The bug seems to occur in all GPU plugins (neon, peops, unai).

The problem is that the VRAM->VRAM copy does not handle the case where the source and destination overlap.

One workaround in Unai is to copy the source to an intermediate buffer first:

diff --git a/plugins/gpu_unai/gpu_raster_image.h b/plugins/gpu_unai/gpu_raster_image.h
index 0c82aa97..31ad2692 100644
--- a/plugins/gpu_unai/gpu_raster_image.h
+++ b/plugins/gpu_unai/gpu_raster_image.h
@@ -81,14 +81,19 @@ INLINE void gpuMoveImage(void)
        if( (x0==x1) && (y0==y1) ) return;
        if ((w0<=0) || (h0<=0)) return;

-       if (((y0+h0)>512)||((x0+w0)>1024)||((y1+h0)>512)||((x1+w0)>1024))
+       if (1)
        {
                u16 *psxVuw=GPU_FrameBuffer;
                s32 i,j;
-           for(j=0;j<h0;j++)
-                for(i=0;i<w0;i++)
-                 psxVuw [(1024*((y1+j)&511))+((x1+i)&0x3ff)]=
-                  psxVuw[(1024*((y0+j)&511))+((x0+i)&0x3ff)];
+               u16 *tmp = (u16 *)alloca(sizeof(*tmp) * w0 * h0);
+
+               for (j = 0; j < h0; j++)
+                       for (i = 0; i < w0; i++)
+                               tmp[j * w0 + i] = psxVuw[1024*((y0+j)&511)+((x0+i)&0x3ff)];
+
+               for (j = 0; j < h0; j++)
+                       for (i = 0; i < w0; i++)
+                               psxVuw[1024*((y1+j)&511)+((x1+i)&0x3ff)] = tmp[j * w0 + i];
        }
        else if ((x0&1)||(x1&1))
        {

Of course this isn't very optimized, but at least it works.

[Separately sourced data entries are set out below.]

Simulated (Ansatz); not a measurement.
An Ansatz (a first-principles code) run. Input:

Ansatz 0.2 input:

Squall-Leonhart commented 1 year ago

The bug seems to occur in all GPU plugins (neon, peops, unai).

It doesn't occur in Kazzuya Soft

notaz commented 1 year ago

This should be fixed now. Many thanks to everyone who helped debugging this and posted info.

pcercuei commented 12 months ago

@notaz, your commit 36da9c1305 breaks Looney Tunes Sheep Raider. When trying to enter the very first level, the loading screen will never complete. I have no idea how it can be related; but reverting this commit on master fixes it.

m4xw commented 12 months ago

Also I got told unai broke as well (may or may not be related to that commit)

pcercuei commented 12 months ago

@m4xw broke how? We're using Unai and I didn't notice breakages related to this commit.

notaz commented 12 months ago

When trying to enter the very first level, the loading screen will never complete

Well it actually completed but it wasn't visible because I forgot to mark the fb for flipping. It should be fixed now.

m4xw commented 12 months ago

Duke TTK (Corruption on startup) image

https://github.com/notaz/pcsx_rearmed/assets/13141469/6e0182cd-ec2e-4016-bb2b-62b933ebd810

m4xw commented 12 months ago

Dunno whats up with the video so heres another upload https://m4xw.net/nextcloud/index.php/s/akMMf2diqQYsZ7M Edit: Actually seems to not playback too, wth. Anyway theres a flicker happening Actually seems to work in VLC, weird.

Ploggy commented 12 months ago

The flickering is to do with Unai's Dithering, turn it off and the flickering will stop.